BBC Licence Fee Settlement and Annual Report - Culture, Media and Sport Committee Contents

Letter to the Rt Hon Jeremy Hunt MP, Secretary of State, Department for Culture, Media and Sport from Amyas Morse, Comptroller and Auditor General, National Audit Office, 22 October 2010

Thank for your letter of 22 September about National Audit Office access to the BBC. I wanted to take a little time to reflect before responding.

I should start by registering my concern that we were only informed of the Government's planned announcement a few days before it was made. These are matters that directly concern the work of the National Audit Office, and I must therefore ask that we are involved from the outset in the discussions about the wording of the relevant parts of the formal Agreement between the Government and the BBC. As an Officer of the House of Commons, I will be looking for an outcome which is consistent with the Comptroller and Auditor General's ability to support Parliament by providing independent and unfettered scrutiny of the BBC.

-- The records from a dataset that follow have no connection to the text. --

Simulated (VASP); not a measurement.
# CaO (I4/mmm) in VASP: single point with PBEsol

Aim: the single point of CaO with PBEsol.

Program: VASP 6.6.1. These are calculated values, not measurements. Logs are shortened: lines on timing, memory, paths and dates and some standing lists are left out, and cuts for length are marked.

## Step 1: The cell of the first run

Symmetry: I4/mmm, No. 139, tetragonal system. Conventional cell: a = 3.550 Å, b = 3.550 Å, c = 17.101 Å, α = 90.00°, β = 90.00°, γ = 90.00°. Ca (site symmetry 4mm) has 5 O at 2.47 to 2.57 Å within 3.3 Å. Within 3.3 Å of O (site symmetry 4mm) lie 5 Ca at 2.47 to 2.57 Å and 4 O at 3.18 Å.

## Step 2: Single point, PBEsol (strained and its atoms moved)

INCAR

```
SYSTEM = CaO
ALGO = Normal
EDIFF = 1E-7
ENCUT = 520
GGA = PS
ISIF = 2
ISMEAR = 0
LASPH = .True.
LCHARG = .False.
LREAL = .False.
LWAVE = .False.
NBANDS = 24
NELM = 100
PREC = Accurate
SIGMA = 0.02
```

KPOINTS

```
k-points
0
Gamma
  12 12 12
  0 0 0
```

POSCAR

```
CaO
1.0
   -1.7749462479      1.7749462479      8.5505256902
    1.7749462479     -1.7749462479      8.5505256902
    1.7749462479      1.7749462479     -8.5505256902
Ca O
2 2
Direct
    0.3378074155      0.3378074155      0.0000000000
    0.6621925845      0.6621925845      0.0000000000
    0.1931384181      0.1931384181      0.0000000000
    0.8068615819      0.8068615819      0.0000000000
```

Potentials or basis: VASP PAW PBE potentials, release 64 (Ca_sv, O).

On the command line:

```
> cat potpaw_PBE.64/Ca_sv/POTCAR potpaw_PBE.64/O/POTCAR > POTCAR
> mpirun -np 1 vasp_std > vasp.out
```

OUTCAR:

I am grateful for confirmation that you have agreed in principle with the BBC that the Comptroller and Auditor General will be able to decide which areas of BBC spending will be examined by the National Audit Office. This is a positive step, although "spending" does not capture the full scope of our interest, which is in the use of all BBC resources and includes revenue generating activities, as they both exploit BBC resources and contribute to them.

I also welcome your assurance that we will have the right of access to any information required to carry out our programme of work, and this right should extend to the information we need to identify the areas to be examined. I should add, however, that without a statutory right of access, we will continue to have no right of access to information covered by the Data Protection Act.

I agree with you that the position on editorial matters needs to be clear. Just as we do not question the merits of government policy objectives, we do not and should not question the BBC's editorial judgements. I have previously made clear to the BBC that I am happy to work with them to come to a working definition of editorial policy which is not so broad as to inhibit or prevent proper audit scrutiny of the way BBC resources are used.

You envisage a "requirement" that we inform the BBC Trust before deciding our programme of work. In a public statement on 22 September the BBC Trust went further and referred to the National Audit Office choosing its programme "on an annual basis". As your letter is silent on who will decide the timing of value for money work, it might be helpful to clarify what I have in mind. The Comptroller and Auditor General's ability to decide what to do and when to do it go hand in hand. The former is worth little without the latter. We would expect to discuss our plans with the BBC Trust and the BBC Executive so we could take account of their views, as we do with other organisations, but I would be unwilling to commit to annual plans. We must have flexibility to react to changing circumstances and issues of the day.

I am disappointed that it remains your view that my reports should reach Parliament via the BBC Trust and the Secretary of State. This means that the Comptroller and Auditor General will not control the timing of publication. It raises the possibility that the BBC Trust or the Secretary of State could redact material or indeed not publish the report, and, under current arrangements, it means that the BBC, uniquely, responds to the issues raised by our reports before they have been considered in Parliament.

I have shared with you previously my view that the Comptroller and Auditor should be the external auditor of the BBC's accounts, an appointment which the BBC Trust can make only with the approval of the Secretary of State. This is more than a point of principle, as we will not be as well placed to identify and deliver a fully informed programme of value for money work as we would be were we the BBC's external auditors.

I understand that there are difficult issues at play here and welcome your commitment to monitoring the effectiveness of the arrangements proposed in your letter. I am concerned, however, that audit access which depends on continuing agreement between Government and the BBC rather than on statute leaves important matters unresolved and may mean that in practice the Coalition's proposals may not take things much further forward in terms of independent scrutiny of the BBC.

Finally, I should tell you that John Whittingdale, Chair of the Culture, Media and Sport Committee, has written to seek my views on the Government's proposed changes. I thought the most straightforward way of dealing with his request would be to let him see this letter to you and so I am sending him a copy.

I am also copying the letter to Jonathan Stephens.